Many bikes fly the "retro" banner. They work because that outmoded concept was never wrong, it was merely set aside for something that was either more fashionable or suited to a niche that was currently more popular. Many of the retro offerings hearken back to what made the mountain bike so appealing: it was a general purpose bike. People like a general purpose bike. They want it strong, durable, light enough, as simple as possible and with both a long shelf life and a long usable life.
Racers and performance riders of any sort have always been willing to sacrifice longevity for various other important qualities that enhance performance. The sporty enthusiast has tried to mix some performance with the practicality. The well funded enthusiast might even have a finicky greyhound or two in the lineup. But the foundation of a durable cycling culture has to be a durable cycle. Cycling should be a long term relationship.
Now I just have to figure out how to turn some income on free advice.
I hope this feature will only have to be up a short while. I hope such efforts will not be needed again. I don't like to link any monetary appeal to this blog because I want it to be about ideas, free and clear. But sometimes you have to pledge at least some portion of your life, your fortune and your sacred honor in support of the cause of freedom.
Quite simply (and completely unfortunately),the debate over cycling on the roadway will determine how this nation defines that roadway. Is it a speedway? A race track for survival of the swiftest? Or is it the descendant of aboriginal paths, the link by which everyone gets from place to place by the means they deem appropriate?

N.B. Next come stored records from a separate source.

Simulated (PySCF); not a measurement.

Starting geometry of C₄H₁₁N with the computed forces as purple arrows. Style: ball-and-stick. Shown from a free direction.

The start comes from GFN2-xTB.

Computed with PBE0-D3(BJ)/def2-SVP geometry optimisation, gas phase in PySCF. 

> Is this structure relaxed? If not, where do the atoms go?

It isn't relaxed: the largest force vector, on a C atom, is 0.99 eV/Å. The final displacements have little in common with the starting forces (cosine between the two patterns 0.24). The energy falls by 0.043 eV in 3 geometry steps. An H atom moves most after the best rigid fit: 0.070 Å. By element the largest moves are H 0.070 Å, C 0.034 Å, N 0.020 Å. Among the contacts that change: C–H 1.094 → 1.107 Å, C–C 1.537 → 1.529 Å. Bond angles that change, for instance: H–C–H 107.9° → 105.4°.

I believe some Americans are afraid of cycling. Not only are they themselves afraid to ride, they are afraid to see a lot of other people ride, because they fear it will make us a backward nation. What has happened in other nations as soon as their economic status rises? They quit pedaling and get something motorized.
Cycling carries various stigmas, of backwardness, poverty or incurable quaintness. It's all very well for Denmark or the Netherlands to promote cycling. They're cute little countries, not backward, but not to be taken seriously in a world of Superpowers, past and present.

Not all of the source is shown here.